Sierra Leone to take in hundreds of West Africans deported by US, minister says

Minister of Foreign Affairs Timothy Kabba, pictured at an Ecowas meeting in Abuja in December 2025, has said Sierra Leone will take in hundreds of West African migrants deported from the US. AFP - LIGHT ORIYE TAMUNOTONYE

Sierra Leone has agreed to take in hundreds of West African migrants who are being deported by the United States, its foreign minister has said – the latest deal as part of the ​Trump administration's bid to accelerate removals.

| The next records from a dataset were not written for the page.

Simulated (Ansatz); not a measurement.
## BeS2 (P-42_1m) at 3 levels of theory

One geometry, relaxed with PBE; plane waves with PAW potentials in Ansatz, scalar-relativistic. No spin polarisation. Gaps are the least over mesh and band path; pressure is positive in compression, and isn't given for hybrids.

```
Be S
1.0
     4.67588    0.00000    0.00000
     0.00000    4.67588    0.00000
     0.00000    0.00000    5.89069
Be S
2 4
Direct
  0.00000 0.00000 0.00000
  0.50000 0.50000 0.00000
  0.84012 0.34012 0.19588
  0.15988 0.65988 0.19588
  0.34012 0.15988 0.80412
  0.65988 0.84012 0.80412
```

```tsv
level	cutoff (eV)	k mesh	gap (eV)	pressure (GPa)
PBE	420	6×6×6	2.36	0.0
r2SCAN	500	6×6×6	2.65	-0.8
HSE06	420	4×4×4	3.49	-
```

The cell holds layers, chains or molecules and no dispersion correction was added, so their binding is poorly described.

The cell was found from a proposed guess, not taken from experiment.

The first flight of so-called third-country deportees will arrive in ⁠Sierra Leone on 20 May transporting 25 nationals from Senegal, Ghana, Guinea and Nigeria, Foreign Minister Timothy Kabba told Reuters.

Sierra Leone signed a Third Country National Agreement ‌with the US to accept 300 Ecowas citizens from the US per year with a ⁠maximum of 25 a month," Kabba said, referring to the 15-member West African regional bloc.

The US has previously sent third-country deportees to African states including Democratic Republic of Congo, Ghana, Cameroon, Equatorial Guinea ​and Eswatini.

The move has been criticised by legal experts and rights groups over the legal ‌basis for the transfers and the treatment of deportees sent to countries where they are not nationals.

How Trump’s 'deportation campaign' is reshaping ties with Africa

Deportees to Africa forced home

Sierra Leone's arrangement to accept only deportees from Ecowas countries is similar to that of Ghana.

Deportees sent to Ghana, Equatorial Guinea and elsewhere on the continent have then been forced to return to their home countries ​despite receiving court-ordered protection in the US designed to prevent that from happening.

It is unclear whether the deportees sent to Sierra Leone will be allowed to stay there.

Kabba did not say what Sierra Leone would get in ​return for taking in the deportees, but noted it was "part of our bilateral relationship with ​the US to assist with its immigration policy".

In a report published in February entitled "At what cost?", Democrats on the Senate Foreign Relations Committee said the total ​cost of third-country removals was unknown, but that more than $32 million had been sent directly to five countries – Equatorial Guinea, Rwanda, El Salvador, Eswatini and Palau.

Latin American migrants deported from US await their fate in DRC

The US and Sierra Leone have been at odds on deportations before. In 2017, during the first Trump administration, Washington said the US Embassy in Freetown would deny tourist and business visas ⁠to Sierra Leonean foreign ministry and immigration officials because the government was refusing to take in Sierra Leonean deportees.

The State Department did ⁠not immediately respond ​to a request for comment on the new agreement with Sierra Leone. The White House and the State Department have previously said the deportations are lawful.